Being Big is Not Easy

She watched her brother take his first bites of food as he sat in my lap. He grimaced, but opened his mouth for more, and we all cheered.

It was not easy for her to swallow.

At breakfast, she cheered along with us, although she picked up an old habit of banging on her tray as loudly as she could.

But at lunch, as she watched him sit on my lap again, so close to me as she sat a foot away, it must have occurred to her that this was the new way things were going to be.

So used to being the center of attention, she realized she was no longer the only bright star in the family constellation (although she was still the brightest). Here he was, to stay, forever, in the lap that used to be hers.

Used to be? That can not be. Why should I sit here quietly?

And so she screamed. And screamed. And screamed.

This was the scene this morning at breakfast. I guess it was to be expected. She would not eat her food or be consoled or quiet down. She would not settle for anything less than my full attention.

But her brother had to eat. It was his turn, his moment. He had waited so expectantly for this milestone, although probably not as expectantly as I did. All the research, the new wooden bowls, the new blue spoons, the brown rice ground up (organic, of course—let's see how long that lasts), the milk freshly squeezed, they all led up to this first taste of solid food. And I wasn't about to hand him over to someone else to feed.

So I let her scream. And scream. And scream.

Feelings are not shut down here; at least, we try. She had to scream. She had to express her hurt. It was not going to go away with a shush or a treat. Her brother was here to stay. But her feelings didn't have to.

After he'd finished most of his meal, I let our helper hold him and turned my attention to my bigger baby. On my lap once again, her arms wrapped around me.

"It's not easy watching Mommy feed Jacob, huh? Do you miss being the baby that Mommy feeds?" She nodded through her tears. "Did you just want to sit with Mommy for awhile?" No answer.

She sat in my arms silently for a very long time.
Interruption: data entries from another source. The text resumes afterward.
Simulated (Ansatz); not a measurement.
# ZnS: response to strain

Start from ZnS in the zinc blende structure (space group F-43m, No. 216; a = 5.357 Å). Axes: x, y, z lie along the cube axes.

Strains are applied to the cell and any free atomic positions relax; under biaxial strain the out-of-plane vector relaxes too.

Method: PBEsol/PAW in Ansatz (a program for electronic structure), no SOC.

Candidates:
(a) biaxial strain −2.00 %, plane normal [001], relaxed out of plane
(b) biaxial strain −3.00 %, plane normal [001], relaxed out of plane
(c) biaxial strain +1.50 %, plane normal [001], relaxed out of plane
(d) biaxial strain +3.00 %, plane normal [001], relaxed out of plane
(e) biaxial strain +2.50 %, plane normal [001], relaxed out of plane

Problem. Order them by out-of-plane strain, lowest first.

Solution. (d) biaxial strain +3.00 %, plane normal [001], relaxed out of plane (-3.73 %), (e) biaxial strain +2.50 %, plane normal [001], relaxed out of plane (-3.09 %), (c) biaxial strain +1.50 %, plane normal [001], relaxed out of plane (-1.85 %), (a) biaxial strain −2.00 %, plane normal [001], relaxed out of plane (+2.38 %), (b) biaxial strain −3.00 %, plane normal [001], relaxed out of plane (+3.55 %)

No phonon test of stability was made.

Is your "big" girl or boy having big feelings about having a little sibling? Here are some words from wiser teachers that I try to remember:

Helping Kids Adjust to Life with a New Baby (janet lansbury)
10 Tips to Foster Great Sibling Relationships from the Start (aha parenting)
Preschooler Jealous of Baby: What to Do (aha parenting)
7 Ways to Help Your Child Adjust to a New Baby (huffington post)
From Sibling Rivals to Sibling Best Friends (peaceful parents, confident kids)

It is not easy being a big sister, but it can be beautiful.